In this man’s horn, attached to his lips, connected to his head, filtering for human contact his soul, is the sum total of a long life’s worth of absorbing and dealing with music. When he picks up the soprano and looks to be expertly fellating the thing, it’s not some gimmick parlor trick. He just so happens to know that’s the only way the particular fluttering, shimmering sheet of sound he wants is gonna come out the thing. Hell, you start to get the feeling that when the phlegm builds up just so much and he gurgles into the mouthpiece just a lil that it too was part of the plan. (The knowing wink, the sly grin lets you know dude is just getting on in years. But he’s ok with it. Owns it.)

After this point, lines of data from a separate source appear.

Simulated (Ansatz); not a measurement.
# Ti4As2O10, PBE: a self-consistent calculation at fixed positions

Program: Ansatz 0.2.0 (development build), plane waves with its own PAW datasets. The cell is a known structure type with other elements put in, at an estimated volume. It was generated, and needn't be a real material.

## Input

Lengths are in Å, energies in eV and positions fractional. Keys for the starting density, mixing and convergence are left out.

Then the kids from the Chromatic Mysteries/kohoutek collectives, the DC underground improv scene all stars, get up. The guitar player and Scott Verrastro provide a rythm section for a band playing out of time: The guitar delayed and effect-pedalled into oblivion such that he can play a minimal, tribal bassline against what sounds like a deep organ vamp from a 30-minute late 60s electric Miles mind bender against runs of virtuosity that sound like Charlie Christian pitch-shifted and run through a black hole. Verrastro starts with his signature found object patter and cymbal scrapes which give way to a tweaking Elvin Jones impression which coalesces into a late-Unwound Sara Lund gallop.
Overtop, the two saxes try to work off the bits of languid melody and melancholy stasis in Brotzmann’s solo turn. But he’s having none of it, determined to turn this into a free jazz jam session. A cutting contest by any other name. He brings the hellfire, and the other two have no choice but to respond. And they hold their own. All three now, building off each other and the drums’ propulsion, daring each other to higher and higher flights of violent, delirious fancy.
That’s the beauty of this music. Like Bird creating the bop after afterhours, when the bills were paid (or marginally staved off) with swing and r&b, on the bandstand with nameless troubadours and Monkian genius alike; these cats, part of a local, deeply underground and idiosyncratic scene can share the stage on any given night in a rickety dive bar with an iconoclast. And give him a run for his money.
Brötzmann’s quiet, lyrical passages in the solo hit also served to remind me that out from under the wall of distortion, the Velvet Lounge is a very rickety joint indeed. Like a pirate ship straining against the wind and the rain and the surf. My shoes stuck to the floor, Kim’s voice came up from a punky bubble between sets. Fagen crooned downstairs. Cops were everywhere last night.
A lot of the classic Brötzmann cuts from the 60s and 70s are currently available on eMusic. They’ll peel your paint and scrape your brain but you’ll thank him in the morning.